NURSERY UNIVERSITY (Marc H. Simon, Matthew Makar, U.S.). 90 minutes. Saturday (April 19), 4:30 pm, ROM; Sunday (April 20), 6:45 pm, Al Green; ENCORE SCREENING: Sunday (April 27), 7 pm at the Al Green. Rating: NNNN
If you thought getting into the best colleges was difficult, that’s nothing compared to what faces Manhattan parents who are trying to get their three-year-old bundles of joy into the right private nursery school in a fiercely competitive market.
At some fabled institutions like the Chelsea Day School, City & Country and Mandell, there may be a couple dozen spots for new students, and up to 15 applications for each spot. Even if a student gets in, the family’s facing exorbitant fees, but that’s the least of the problems for most of the well-off subjects who are convinced that getting their kid into the right school early on will pave the way for a charmed life.
Directors Marc H. Simon and Matthew Makar initially approach their subject like high satire, using cutesy music and crayon-drawn graphics to accompany the shocking statistics. (It’s fitting – the subject, if you think about it, is pretty absurd.)
But soon we get to know five very different families as they work their way through the process. The families target the schools they want, try to secure applications (the day after Labour Day is when the action begins) and then, if they succeed in a lottery process or work their way up the inevitable wait list, actually get to sit through an interview, where both children and parents are casually monitored to see whether they’ll be a good fit. After that is when the real waiting begins, until the nail-biting period in March when the acceptance/rejection letters go out.
The directors, who remain invisible throughout (except for the adorable end credits), have chosen their subjects well. We follow Ivy League school-educated parents who are used to getting their first choice in everything, but also see people who have had to compromise and settle all their lives.
It’s hard not to sympathize with the subjects, who include a single mom in her 50s who’s raising twins, one of them with a learning disability, and a pair of black parents from Harlem who want to give their boy what they didn’t have. Even the one conniving West Village mom is understandable. Who, in the end, doesn’t want the best for their child?
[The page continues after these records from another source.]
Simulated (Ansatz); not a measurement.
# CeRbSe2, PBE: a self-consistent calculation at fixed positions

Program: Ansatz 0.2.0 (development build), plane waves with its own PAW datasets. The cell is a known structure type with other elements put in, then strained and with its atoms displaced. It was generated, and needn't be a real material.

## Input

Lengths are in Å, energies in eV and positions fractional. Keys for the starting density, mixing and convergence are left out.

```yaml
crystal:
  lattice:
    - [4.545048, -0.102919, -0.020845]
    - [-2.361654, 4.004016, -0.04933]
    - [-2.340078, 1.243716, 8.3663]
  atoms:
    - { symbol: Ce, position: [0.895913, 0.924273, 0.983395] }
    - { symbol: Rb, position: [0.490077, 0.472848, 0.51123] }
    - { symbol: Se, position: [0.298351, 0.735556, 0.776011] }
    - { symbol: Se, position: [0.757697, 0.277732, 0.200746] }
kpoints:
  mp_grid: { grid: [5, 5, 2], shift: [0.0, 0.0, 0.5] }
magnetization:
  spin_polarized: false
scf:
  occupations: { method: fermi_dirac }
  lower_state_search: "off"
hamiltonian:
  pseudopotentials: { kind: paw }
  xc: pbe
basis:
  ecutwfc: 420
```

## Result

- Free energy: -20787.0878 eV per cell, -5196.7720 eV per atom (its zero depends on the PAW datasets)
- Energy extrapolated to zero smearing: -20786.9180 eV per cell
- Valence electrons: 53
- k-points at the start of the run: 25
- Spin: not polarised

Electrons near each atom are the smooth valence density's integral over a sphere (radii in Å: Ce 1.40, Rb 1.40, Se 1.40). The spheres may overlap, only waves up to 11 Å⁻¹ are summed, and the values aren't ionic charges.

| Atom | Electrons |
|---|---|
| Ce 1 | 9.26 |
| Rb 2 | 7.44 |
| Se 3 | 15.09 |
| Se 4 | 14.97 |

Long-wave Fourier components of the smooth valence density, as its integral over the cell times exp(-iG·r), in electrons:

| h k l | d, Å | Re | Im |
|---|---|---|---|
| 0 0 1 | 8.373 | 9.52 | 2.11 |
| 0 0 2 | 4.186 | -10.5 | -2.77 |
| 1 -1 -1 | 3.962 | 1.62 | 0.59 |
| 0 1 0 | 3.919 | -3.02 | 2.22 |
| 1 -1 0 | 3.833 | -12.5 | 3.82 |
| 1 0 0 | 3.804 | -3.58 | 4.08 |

We also get to see what life is like from the other side of the application process. The Mandell School’s Barbara Rowe radiates warmth, humour and intelligence, and you can tell it’s heart-breaking for her and her colleagues to turn away qualified children.
If you’re looking for a documentary that’ll make you laugh, cry and keep you on the edge of your seat, apply for a ticket to Nursery University. Just hope you get in.